No Spoilers.
The movie is very human and adult. Christians might think I’m referring to the violence, or the sex, and I should address those things up front because I’m really not talking about those things at all.
It was exceedingly violent; don’t expect otherwise. The violence was on par with a zombie flick or Grindhouse. The sexual content was graphic. Not Basic Instinct graphic but pretty darn close. You will be exposed to full frontal male (non-sexual) nudity.
The movie was long. Clocking in at two hours and forty five minutes total film time (that’s to the end of the scrolling credits) a person needs to realize that they’re not merely watching a story, they’re watching the formulation of a question.
The movie isn’t about someone like Batman (that everyone knows the back story). It isn’t Ironman (which we quickly understand). This isn’t even X-Men which allows you to focus in on a couple of characters while the rest add some special effects filler. These characters are completely new, completely human, with their own back stories generating their very human flaws.

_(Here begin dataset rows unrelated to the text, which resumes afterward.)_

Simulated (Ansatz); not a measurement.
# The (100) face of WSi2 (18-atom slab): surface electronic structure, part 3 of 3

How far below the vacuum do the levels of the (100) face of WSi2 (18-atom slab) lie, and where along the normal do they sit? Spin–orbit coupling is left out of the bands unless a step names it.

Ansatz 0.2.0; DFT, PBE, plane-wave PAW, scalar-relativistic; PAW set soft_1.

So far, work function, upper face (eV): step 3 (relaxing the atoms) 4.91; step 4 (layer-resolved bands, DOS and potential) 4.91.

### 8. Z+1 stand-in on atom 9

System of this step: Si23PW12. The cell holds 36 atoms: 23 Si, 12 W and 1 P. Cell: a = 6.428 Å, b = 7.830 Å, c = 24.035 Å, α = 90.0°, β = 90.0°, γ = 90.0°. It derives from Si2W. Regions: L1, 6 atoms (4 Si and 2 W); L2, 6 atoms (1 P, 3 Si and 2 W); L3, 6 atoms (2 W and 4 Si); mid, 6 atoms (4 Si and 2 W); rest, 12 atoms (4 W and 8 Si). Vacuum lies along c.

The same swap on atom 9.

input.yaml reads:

Alan Moore (author) didn’t think that his comic book series (which incidentally is listed as one of Time’s Top 100 must read books) was adaptable to movie format. Director Zack Snyder, after the victory of adapting 300 to film format, decided to carry on and transport the book to the new medium. Snyder decided to do it anyway and I think he succeeded marvelously.
The movie (like the book before it) goes about setting up a scenario with humanity at the very brink of destruction by its own ability to do so. And yet, while having the means to perhaps settle this thing because a meta-human (Dr Manhattan—the only one with powers), we quickly realize that their vision of god is horrendously flawed, inhumane, disconnected and ultimately something to be feared. His nudity is nothing more than molecules arranged a certain way while approaching interactions with people as the wisps of smoke they are to his own existence.
And that’s where we really start getting to the Question being asked.
The story occurs in an alternate timeline with people (regular people) who decide to fight crime by wearing costumes. The idea was novel but eventually becomes painful. What started off as a smile quickly becomes the gritted teeth of a person keeping up the façade realizing that they are the ideology of a humanity doing the same. They, in effect, wind up being humanity’s flawed answer to the Question “What should we do?”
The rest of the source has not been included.